NORWALK — If you are a regular Norwalk Daily Voice reader, you probably won’t notice much difference. You will still be able to find out if a storm is on the way, who is hiring, what “for sale” houses will be on display this weekend and, most importantly, what to do this weekend and what to do this week.
You will still be able to see what The Daily Norwalk’s Facebook friends think about potholes and gun control and the like, and, five days a week, you will be able to find out what The Daily Voice and the Norwalk Police Department think were the most important and interesting police reports the day before.
Maybe a few times a week you also will find out what the esteemed city leaders decided on your behalf the night before.

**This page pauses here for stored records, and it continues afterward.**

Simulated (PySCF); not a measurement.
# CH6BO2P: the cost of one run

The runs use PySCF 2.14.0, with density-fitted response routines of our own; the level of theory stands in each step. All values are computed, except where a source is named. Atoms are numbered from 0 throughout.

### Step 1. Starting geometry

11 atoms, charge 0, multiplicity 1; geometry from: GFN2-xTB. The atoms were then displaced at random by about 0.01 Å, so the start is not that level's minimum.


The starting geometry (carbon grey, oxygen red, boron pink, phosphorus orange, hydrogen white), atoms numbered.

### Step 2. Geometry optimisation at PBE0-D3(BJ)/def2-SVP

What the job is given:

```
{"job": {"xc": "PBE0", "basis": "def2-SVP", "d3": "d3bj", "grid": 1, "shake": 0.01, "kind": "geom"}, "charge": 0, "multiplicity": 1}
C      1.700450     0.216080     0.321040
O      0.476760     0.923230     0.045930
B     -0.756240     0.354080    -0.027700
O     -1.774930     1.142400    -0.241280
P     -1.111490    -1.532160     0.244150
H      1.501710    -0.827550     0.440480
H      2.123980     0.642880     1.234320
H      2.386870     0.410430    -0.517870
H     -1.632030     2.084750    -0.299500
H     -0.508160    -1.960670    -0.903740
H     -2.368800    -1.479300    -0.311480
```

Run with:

It might not be first. It seldom is. And it might have a few more typos, and it might have a few more “holes” in the stories – what we editors call those parts of the story that leave readers with lingering questions.
But that is the way things are today in the news business. Clicks over quality. Just the icing, with no cake. Lots of stenography with no probing questions. Don’t rock the boat, baby; don’t tip the boat over.
Newspapers are dying, we are told. The world is moving online. Newspapers are irrelevant.
Now we have Patch and The Daily Voice and other corporate online chains following in the tradition of their print forerunners – they are dumbing down their products, shrinking their staffs and their offerings and putting quality on a back burner in search of profit.
I was laid off Monday morning, along with nearly two dozen other journalists across Fairfield and Westchester counties and 11 towns in Massachusetts. Five of those journalists were middle-aged or older, each with decades of experience and credits that included The New York Daily News, the Boston Herald and other significant regional papers, people who knew the difference between journalism and stenography.
In Central Massachusetts, 11 communities lost their community news sites. Many of those sites dated back to 2009, when Jack Schofield and Jenn Lord Paluzzi set up a news group that was bought just a bit more than 1 ½ years ago. Two months ago The Daily Voice shut down a couple sites and opened a couple new ones. Monday, it locked the doors on all 11 sites.
In Westchester, there used to be three managing editors for 30-plus sites. The editors were supposed to supervise reporters, assure quality news judgments, quality writing, and quick responses by a group made up of mostly young reporters. Today there is one managing editor.
There is one ME in Fairfield, too. And one less sports reporter (now there are none) and one less news reporter (two if you count the guy they bounced a week ago).
This is the path trod by print papers en route to the tar pits, folks. And if you are reading this site, you are among those who know you deserve better.
Independent sites, like this one, are becoming the last refuge for journalists who don’t want to stop with the sound bites and the spin. Sure, that wrankles some folks in this age of all-or-nothing politics and cable channels that stridently color things red or blue. But, fact is, the idea is to speak truth to power, to not allow the powerful to get so powerful that they have free rein to do as they please.
Corporate media takes scads of money from private interests and from businesses that may then appear to get special treatment. Little independents must struggle to survive. And unless they get donations and grants, they will quickly fade, leaving the surface-skimmers to half-fill the void.
And that serves no one, except, perhaps the powerful themselves.